Sprint Speed & Acceleration Calculator
Calculate average speed, peak speed, acceleration, and power-to-weight metrics from sprint distance and time inputs.
Formulas Used
Average Speed:
v̄ = d ÷ t (m/s)
Acceleration from Rest (split phase):
Using kinematics with v₀ = 0:
d‑split = ½ · a · t‑split² ⇒ a = 2 · d‑split ÷ t‑split² (m/s²)
Estimated Peak Speed at End of Split:
v‑peak = a · t‑split (m/s)
Kinetic Energy:
KE = ½ · m · v̄² (Joules)
Average Mechanical Power:
P̄ = KE ÷ t = (½ · m · v̄²) ÷ t (Watts)
Propulsive Force (acceleration phase):
F = m · a (Newtons, Newton’s 2nd Law)
Peak Power (acceleration phase):
P‑peak = F · v‑split = m · a · v‑split (Watts)
Assumptions & References
- Athlete starts from a stationary position (v₀ = 0 m/s) for acceleration calculations.
- Acceleration is assumed uniform (constant) during the split phase; real sprints exhibit non-linear acceleration profiles.
- Air resistance, wind, and surface friction are not modelled; results represent idealized mechanical values.
- Split-phase speed is the average over that segment, not instantaneous peak speed.
- Power calculations use translational kinetic energy only; rotational energy of limbs is excluded.
- Kinematics reference: d = v₀t + ½at² (Newtonian mechanics).
- Power-to-weight benchmarks: elite male sprinters typically achieve 25–35 W/kg peak; recreational athletes 10–18 W/kg.
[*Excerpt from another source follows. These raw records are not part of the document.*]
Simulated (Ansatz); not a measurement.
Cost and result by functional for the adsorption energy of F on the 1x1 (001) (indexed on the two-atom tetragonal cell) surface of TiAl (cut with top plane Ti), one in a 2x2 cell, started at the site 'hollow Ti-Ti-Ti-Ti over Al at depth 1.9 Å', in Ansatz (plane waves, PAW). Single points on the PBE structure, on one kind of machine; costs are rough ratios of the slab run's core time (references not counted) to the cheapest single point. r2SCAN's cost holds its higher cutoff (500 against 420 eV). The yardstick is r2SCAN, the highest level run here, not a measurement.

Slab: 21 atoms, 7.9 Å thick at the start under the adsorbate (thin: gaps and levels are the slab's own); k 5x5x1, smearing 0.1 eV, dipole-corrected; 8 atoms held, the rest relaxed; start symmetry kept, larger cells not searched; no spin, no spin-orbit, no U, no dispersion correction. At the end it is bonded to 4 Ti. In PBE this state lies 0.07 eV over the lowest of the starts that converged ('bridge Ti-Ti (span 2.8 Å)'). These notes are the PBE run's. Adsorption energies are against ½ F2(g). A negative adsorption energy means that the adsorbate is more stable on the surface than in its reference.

- Reference: Morin, J-B. & Samozino, P. (2016). Interpreting Power-Force-Velocity Profiles for Individualized and Specific Training. International Journal of Sports Physiology and Performance.
- Reference: Haugen, T. et al. (2019). Sprint mechanical properties in elite athletes. Journal of Sports Sciences.